Credit: IDG News Service
Mention the word "database," and most people think of the venerable RDBMS that has dominated the landscape for more than 30 years. That, however, may soon change.
A whole crop of new contenders are now vying for a piece of this key enterprise market, and while their approaches are diverse, most share one thing in common: a razor-sharp focus on big data.
Much of what's driving this new proliferation of alternatives is what's commonly referred to as the "three V's" underlying big data: volume, velocity and variety.
Essentially, data today is coming at us faster and in greater volumes than ever before; it's also more diverse. It's a new data world, in other words, and traditional relational database management systems weren't really designed for it.
"Basically, they cannot scale to big, or fast, or diverse data," said Gregory Piatetsky-Shapiro, president of KDnuggets, an analytics and data-science consultancy.
That's what Harte Hanks recently found. Up until 2013 or so, the marketing services agency was using a combination of different databases including Microsoft SQL Server and Oracle Real Application Clusters (RAC).
"We were noticing that with the growth of data over time, our systems couldn't process the information fast enough," said Sean Iannuzzi, the company's head of technology and development. "If you keep buying servers, you can only keep going so far. We wanted to make sure we had a platform that could scale outward."
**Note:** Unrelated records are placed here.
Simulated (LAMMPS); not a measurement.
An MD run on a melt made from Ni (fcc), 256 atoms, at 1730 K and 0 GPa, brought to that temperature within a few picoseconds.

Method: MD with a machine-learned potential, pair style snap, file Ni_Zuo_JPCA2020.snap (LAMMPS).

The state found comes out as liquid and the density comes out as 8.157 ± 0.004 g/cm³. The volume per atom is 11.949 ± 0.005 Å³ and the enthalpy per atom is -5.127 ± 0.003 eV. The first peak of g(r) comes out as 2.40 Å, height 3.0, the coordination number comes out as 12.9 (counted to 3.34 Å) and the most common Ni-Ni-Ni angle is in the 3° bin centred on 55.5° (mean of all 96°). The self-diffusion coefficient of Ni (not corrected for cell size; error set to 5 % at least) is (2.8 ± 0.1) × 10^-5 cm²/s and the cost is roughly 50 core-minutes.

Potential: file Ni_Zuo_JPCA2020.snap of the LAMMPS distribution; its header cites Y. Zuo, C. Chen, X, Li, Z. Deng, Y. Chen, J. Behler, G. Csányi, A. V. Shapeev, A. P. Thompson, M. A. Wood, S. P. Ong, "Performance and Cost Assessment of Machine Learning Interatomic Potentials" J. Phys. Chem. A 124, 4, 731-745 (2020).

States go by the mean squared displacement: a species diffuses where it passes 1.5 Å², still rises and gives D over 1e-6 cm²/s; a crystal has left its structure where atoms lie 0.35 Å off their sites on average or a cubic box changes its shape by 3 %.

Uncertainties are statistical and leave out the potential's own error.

Minimizing disruption was a key goal, Iannuzzi said, so "we couldn't just switch to Hadoop."
Instead, it chose Splice Machine, which essentially puts a full SQL database on top of the popular Hadoop big-data platform and allows existing applications to connect with it, he said.
Harte Hanks is now in the early stages of implementation, but it's already seeing benefits, Iannuzzi said, including improved fault tolerance, high availability, redundancy, stability and "performance gains overall."
There's a sort of perfect storm propelling the emergence of new database technologies, said Carl Olofson, a research vice president with IDC.
First, "the equipment we're using is much more capable of handling large data collections quickly and flexibly than in the past," Olofson noted.
In the old days, such collections "pretty much had to be put on spinning disk" and the data had to be structured in a particular way, he explained.
Now there's 64-bit addressability, making it possible to set up larger memory spaces, as well as much faster networks and the ability to string multiple computers together to act as single, large databases.
"Those things have opened up possibilities that weren't available before," Olofson said.